One can also save money by carefully planning to where to stay. Depending on the place and who you travel with, a hostel, Airbnb, or hotel may be the most cost effective—that is if you don’t have local friends to stay with. When I was in India for 10 days in 2015, I spent a whopping $45 on room and board the whole time. I stayed with a Brandeis University friend in Mumbai and a mutual acquaintance outside of Delhi in Gurgaon. I only stayed in a hostel for 2 nights while in Goa.

As a side note, while in India, I was shocked how well-known Viswanathan Anand is. He is a celebrity like Lebron James is in the United States—EVERYBODY knows him. Most non-chess players in the U.S could not tell you who Hikaru Nakamura, Wesley So, Fabiano Caruana, etc. are. Many will ask you if Bobby Fischer is still alive.

Fancy chess set in a rest stop on the way from Delhi to Agra

This is me in a chess store in the Red Fort in Delhi.

Playing hall of the 2015 Delhi International Open

Before playing in the 2009 Caguas Open, Fide Master Leif Pressman, Expert Bora Yagiz, and I found a cost-effective apartment to rent on Craiglist, which ended up being $30 per night, and we each had a room to ourselves.

This is a picture of the gigantic Casa Del Ajedrez, where the tournament was held.

When playing a chess tournament in the 2011 San Sebastian in Basque Country, Spain, I stayed in a quiet hostel in the heart of town, which more than suited my needs for $15/night. Right after that, I went to the Lille Open in France and found the most frugal option of renting a dorm room at the university where the tournament was being held.

4) Prepare your openings.

Now that we’ve discussed long-term planning, it’s important to discuss the differences between American and European tournaments. Most tournaments in the U.S are 2+ games per day, which means if you are lucky you will have an hour or two in between rounds. Very often, you will have a only a few minutes and need to go and stuff a sandwich in your mouth before the next game.

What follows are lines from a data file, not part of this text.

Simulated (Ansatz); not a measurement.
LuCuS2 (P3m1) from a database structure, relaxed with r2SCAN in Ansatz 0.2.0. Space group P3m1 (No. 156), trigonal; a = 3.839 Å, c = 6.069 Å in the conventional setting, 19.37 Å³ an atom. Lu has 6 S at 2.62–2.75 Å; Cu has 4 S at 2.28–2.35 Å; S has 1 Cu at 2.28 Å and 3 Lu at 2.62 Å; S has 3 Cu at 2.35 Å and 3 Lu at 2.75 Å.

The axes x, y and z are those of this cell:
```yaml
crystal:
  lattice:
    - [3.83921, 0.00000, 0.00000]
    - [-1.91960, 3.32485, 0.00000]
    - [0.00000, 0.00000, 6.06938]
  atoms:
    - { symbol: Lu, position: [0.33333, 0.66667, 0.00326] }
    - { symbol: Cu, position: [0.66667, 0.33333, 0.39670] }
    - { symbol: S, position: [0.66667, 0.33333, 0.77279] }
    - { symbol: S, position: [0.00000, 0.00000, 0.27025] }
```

To the contrary, in Europe, most tournaments are one game per day, meaning you have about 24 hours to prepare for your opponents. The first few times I played abroad, preparation was a weakness as I never knew how to do research on my opponents and prepare my openings.

I wish GM Mesgen Amanov wrote this helpful article, Path to the Podium many years prior! Follow his helpful steps, and you will succeed!

5) Give back to community.

Perhaps the best thing about traveling, particularly when alone, is the ability to self-reflect. Having traveled in both developing countries (e.g., Vietnam, Cambodia and India) and in some of the most wealthy ones (e.g., Iceland, England and Belgium), my perception has often changed. When traveling in India, I thought I was  a rich man when I found out that a day tour around the Taj Mahal and other sites would cost $100 or less. I thought quite the opposite when fast food meals in Iceland costed $15+.

After all, one must remember the famous Beatles song “Can’t Buy Me Love”. Money is nice, but it does not make one happy. What is important is to be grateful for what you do have.

When I was flying home from Mumbai in 2015, I made the grand decision that I would travel to at least one foreign country per year for the rest of my life. So far, I have accomplished that goal. In December 2016, I visited Iceland and even did the famous “chess player’s mecca.”

Despite what the picture depicts, this picture was taken at around 4:30 PM.

Working to take the photo above was not an easy feat. The three friends I went to Iceland with were not chess players and, somewhat understandably, thought I was nuts that I wanted to go visit a grave in the freezing cold and hail in practically pitch darkness. However, I knew I wasn’t going to be in Skogafoss, Iceland anytime again soon and was able to convince my friends to let me see Fischer’s grave.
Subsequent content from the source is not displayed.